A hierarchy can be defined as follows:
$F_0(n) = 1 $ when n = 1, 0 for all other values
$F_{\alpha+1}(n) = \sum_{i=1}^nF_\alpha(i)$
$F_{\alpha}(n) = F_{\alpha[n]}(n)$ when $\alpha$ is a limit ordinal
For the last part, I use the most common system of fundamental sequences, where the n-th term of the fundamental sequence of $\omega$ is n, the n-th term for $\omega*(\alpha+1)$ is w*a + n, the n-th term for w^2 is $\omega \times n$, and the n-th term for $\omega^{\alpha+1}$ is $\omega^\alpha \times n$.
The functions below omega are the binomial coefficients, and $F_\omega(n)$ is the central binomial coefficients. However, the functions after that lack clean formulas. The only way to evaluate them as far as I know is by recursively adding up the values of all the previous functions.
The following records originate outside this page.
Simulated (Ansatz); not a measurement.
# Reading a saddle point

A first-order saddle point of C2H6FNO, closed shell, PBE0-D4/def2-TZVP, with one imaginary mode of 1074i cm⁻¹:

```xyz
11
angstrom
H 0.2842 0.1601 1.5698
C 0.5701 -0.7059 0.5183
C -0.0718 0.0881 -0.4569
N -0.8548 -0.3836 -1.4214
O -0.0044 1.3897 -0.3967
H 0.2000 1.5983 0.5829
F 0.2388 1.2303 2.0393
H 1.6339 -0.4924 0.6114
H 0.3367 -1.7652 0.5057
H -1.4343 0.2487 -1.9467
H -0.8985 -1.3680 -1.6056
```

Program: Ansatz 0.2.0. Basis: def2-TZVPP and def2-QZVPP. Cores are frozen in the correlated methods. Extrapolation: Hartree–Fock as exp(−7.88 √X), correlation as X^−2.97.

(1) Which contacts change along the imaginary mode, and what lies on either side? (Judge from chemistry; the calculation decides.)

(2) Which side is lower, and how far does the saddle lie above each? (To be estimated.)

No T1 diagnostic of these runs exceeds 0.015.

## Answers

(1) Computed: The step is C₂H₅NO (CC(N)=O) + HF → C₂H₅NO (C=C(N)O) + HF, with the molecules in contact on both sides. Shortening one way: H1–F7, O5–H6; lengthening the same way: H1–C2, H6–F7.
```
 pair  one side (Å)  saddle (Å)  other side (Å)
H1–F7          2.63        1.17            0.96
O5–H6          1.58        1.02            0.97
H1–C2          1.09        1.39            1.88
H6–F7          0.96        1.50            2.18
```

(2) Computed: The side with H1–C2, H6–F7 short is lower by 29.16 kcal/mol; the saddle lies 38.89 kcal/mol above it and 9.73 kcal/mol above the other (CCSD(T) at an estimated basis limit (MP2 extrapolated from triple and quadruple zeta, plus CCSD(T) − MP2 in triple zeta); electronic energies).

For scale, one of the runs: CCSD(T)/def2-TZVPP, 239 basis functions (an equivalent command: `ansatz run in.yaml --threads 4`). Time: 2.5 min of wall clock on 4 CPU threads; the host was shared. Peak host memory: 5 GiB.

Is it possible to write a Mathematica code to evaluate these functions? (Most wanted: $F_{\omega^2}(n)$, $F_{\omega^\omega}(n)$, although it would be even better if we could program any function in the linear/polynomial omega level)
Even better, can it be done without taking large amounts of memory/time for relatively small inputs (especially when evaluating higher-level functions such as F_w^w(n))?